On the Road is a weekday feature spotlighting reader photo submissions. From the exotic to the familiar, whether you’re traveling or in your own backyard, we would love to see the world through your eyes.
On the Road continues, forever Alain’s in our hearts.
The first picture below is like a work of art! If I had been on that trip, I’m not sure I would have ever left that spot. ~WaterGirl
One of our favorite wilderness adventures is to canoe down the Green River in Utah. It is a flat water river that flows through Canyonlands National Park down to its confluence with the Colorado River. In many places you can get out of the canoe, sit or lie down in the river, and soak yourself to cool off. By late summer most of the river is less than 4 feet deep and the drop off from the banks is very gradual. There are outfitters in Moab that will rent you the gear, haul you to the put in, and then meet you with a jet boat to take you upstream on the Colorado back to Moab. We have done it several times, sometimes with a group of folks and sometimes just by ourselves. We had to cancel the trip we had planned for this summer. Note – you cannot continue downstream on the Colorado as that’s where the rapids start. These are pictures from three different trips.
There are no established camping spots on the river. While guidebooks have suggested places to stop, access to them depends on water level which varies a lot over the year. The water is very silty so it must be pre-filtered before filtering or boiling. Alternatively, you can take along water in big containers (white object next to the canoe). It is first come first served but you are supposed to locate out of sight and sound of other campsites.

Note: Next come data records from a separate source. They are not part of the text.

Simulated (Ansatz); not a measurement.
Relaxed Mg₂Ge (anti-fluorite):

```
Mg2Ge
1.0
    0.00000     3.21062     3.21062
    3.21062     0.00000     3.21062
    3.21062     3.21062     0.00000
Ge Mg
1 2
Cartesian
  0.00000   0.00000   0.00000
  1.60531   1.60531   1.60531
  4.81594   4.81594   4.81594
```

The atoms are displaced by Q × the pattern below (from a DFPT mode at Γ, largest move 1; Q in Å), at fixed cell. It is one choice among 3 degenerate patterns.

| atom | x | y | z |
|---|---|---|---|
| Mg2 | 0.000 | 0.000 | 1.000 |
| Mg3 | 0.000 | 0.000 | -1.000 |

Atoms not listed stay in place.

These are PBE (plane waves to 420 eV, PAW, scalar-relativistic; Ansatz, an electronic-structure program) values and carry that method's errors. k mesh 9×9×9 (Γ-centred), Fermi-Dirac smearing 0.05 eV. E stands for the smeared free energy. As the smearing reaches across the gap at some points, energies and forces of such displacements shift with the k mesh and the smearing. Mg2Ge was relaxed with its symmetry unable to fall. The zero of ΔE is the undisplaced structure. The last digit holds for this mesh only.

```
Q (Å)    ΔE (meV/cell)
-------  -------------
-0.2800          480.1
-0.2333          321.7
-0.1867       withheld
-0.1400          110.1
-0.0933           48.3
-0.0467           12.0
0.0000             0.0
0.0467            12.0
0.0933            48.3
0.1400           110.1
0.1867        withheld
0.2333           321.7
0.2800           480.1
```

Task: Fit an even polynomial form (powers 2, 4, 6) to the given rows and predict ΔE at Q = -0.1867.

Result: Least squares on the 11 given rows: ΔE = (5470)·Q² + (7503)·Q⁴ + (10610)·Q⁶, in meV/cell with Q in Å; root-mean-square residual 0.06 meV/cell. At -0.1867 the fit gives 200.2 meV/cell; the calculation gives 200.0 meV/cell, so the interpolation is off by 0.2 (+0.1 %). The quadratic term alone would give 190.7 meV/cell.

There are numerous places to pull over and take hikes up canyons that connect to the river. It is desert and the temperature in summer climbs very quickly once you leave the river. Start your hike wearing layers of soaking wet clothes – it really helps.
When the river is low you spend part of your time steering the canoe to avoid running aground on submerged sandbars. When that happens you get out and pull to get back to a deeper channel. The upside is there are numerous sandy spots along the edge of the river to set up camp. Camping on the higher sandbars, like this one, is great too.
Fort Bottom is a place where the river makes a big bend around a low narrow plateau. There is a trail up to the top where you can look both upstream and downstream (to the right).
There is a mysterious stone structure at the top. Who built it and why is not known. The canyon wall in the background is on the upstream side across the river from the plateau. So this point commands quite the vista.
Many of the locations along the river were named by the expeditions of John Wesley Powell. This formation was named because of its supposed resemblance to a Turkish turban. You can camp downstream and then hike along the top of the cliff to some ruins and rock drawings. Take along a life vest and float back down to cool off.
As you travel further downstream toward the confluence with the Colorado the canyon walls get higher.
Early evening and morning light on the rock formations can create views that take your breath away. Maybe next year.